Hidden Truths in Dead Software Paths
Reviewed by Greg Wilson / 2016-06-09
Keywords: Program Analysis
Eichberg2015 Michael Eichberg, Ben Hermann, Mira Mezini, and Leonid Glanz: "Hidden truths in dead software paths". Proceedings of the 2015 10th Joint Meeting on Foundations of Software Engineering, 10.1145/2786805.2786865.
Approaches and techniques for statically finding a multitude of issues in source code have been developed in the past. A core property of these approaches is that they are usually targeted towards finding only a very specific kind of issue and that the effort to develop such an analysis is significant. This strictly limits the number of kinds of issues that can be detected.

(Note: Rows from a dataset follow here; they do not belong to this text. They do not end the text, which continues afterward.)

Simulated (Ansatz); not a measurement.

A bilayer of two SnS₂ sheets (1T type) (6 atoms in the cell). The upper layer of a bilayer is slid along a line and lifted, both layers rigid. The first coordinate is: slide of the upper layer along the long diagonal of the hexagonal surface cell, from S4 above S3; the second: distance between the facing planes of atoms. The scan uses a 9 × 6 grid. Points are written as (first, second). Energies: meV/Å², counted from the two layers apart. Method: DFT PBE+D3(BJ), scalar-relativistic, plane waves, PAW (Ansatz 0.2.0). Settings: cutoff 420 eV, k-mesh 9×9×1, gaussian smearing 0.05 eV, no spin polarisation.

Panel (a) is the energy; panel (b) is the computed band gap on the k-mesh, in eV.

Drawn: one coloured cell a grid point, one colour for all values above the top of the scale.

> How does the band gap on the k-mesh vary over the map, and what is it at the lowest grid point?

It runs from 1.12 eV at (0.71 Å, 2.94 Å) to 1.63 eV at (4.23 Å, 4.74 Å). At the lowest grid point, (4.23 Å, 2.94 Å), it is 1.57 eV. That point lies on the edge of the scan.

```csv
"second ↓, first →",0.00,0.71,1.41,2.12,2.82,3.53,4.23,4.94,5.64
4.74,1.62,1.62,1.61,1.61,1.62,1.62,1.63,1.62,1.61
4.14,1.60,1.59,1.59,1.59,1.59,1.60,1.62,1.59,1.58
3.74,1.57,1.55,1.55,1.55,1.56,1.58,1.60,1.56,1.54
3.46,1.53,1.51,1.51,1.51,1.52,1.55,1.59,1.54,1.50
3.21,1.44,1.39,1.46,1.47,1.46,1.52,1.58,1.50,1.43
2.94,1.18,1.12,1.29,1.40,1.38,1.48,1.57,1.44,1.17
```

In this paper, we discuss a generic approach based on the detection of infeasible paths in code that can discover a wide range of code smells ranging from useless code that hinders comprehension to real bugs. Code issues are identified by calculating the difference between the control-flow graph that contains all technically possible edges and the corresponding graph recorded while performing a more precise analysis using abstract interpretation.
We have evaluated the approach using the Java Development Kit as well as the Qualitas Corpus (a curated collection of over 100 Java Applications) and were able to find thousands of issues across a wide range of categories.
If engineering is indeed "applied science", then this paper is a great example of software engineering. In it, the authors show that it's possible to identify a wide range of problems in code by comparing the actual control flow graph (which is the set of all possible paths through the program) with the abstract interpretation flow graph (which is the set of all paths once possible data values are taken into account). To make this more concrete, the control flow graph (CFG) for:
01: x = 0 02: if x > 0: 03: x = 1
includes the statement on line 3,
but the abstract interpretation flow graph (AIFG) doesn't,
because there's no way it could ever be executed given the possible value(s) of x
.
Code paths that are in the CFG but not in the AIFG signal dead code,
which in turn usually signals logic errors,
such as use of and
instead of or
in a logical test.
The results are impressive;
in particular,
the authors found that a lot of code in widely-used libraries
is littered with unnecessary null
checks,
and that even experienced developers don't seem to understand Boolean operators as well as they should.
Best of all, their tool is available for download under a BSD license. Most developers probably won't have encountered the science behind it in their training—abstract interpretation is a fairly advanced topic—but they'll appreciate the usefulness of the end product.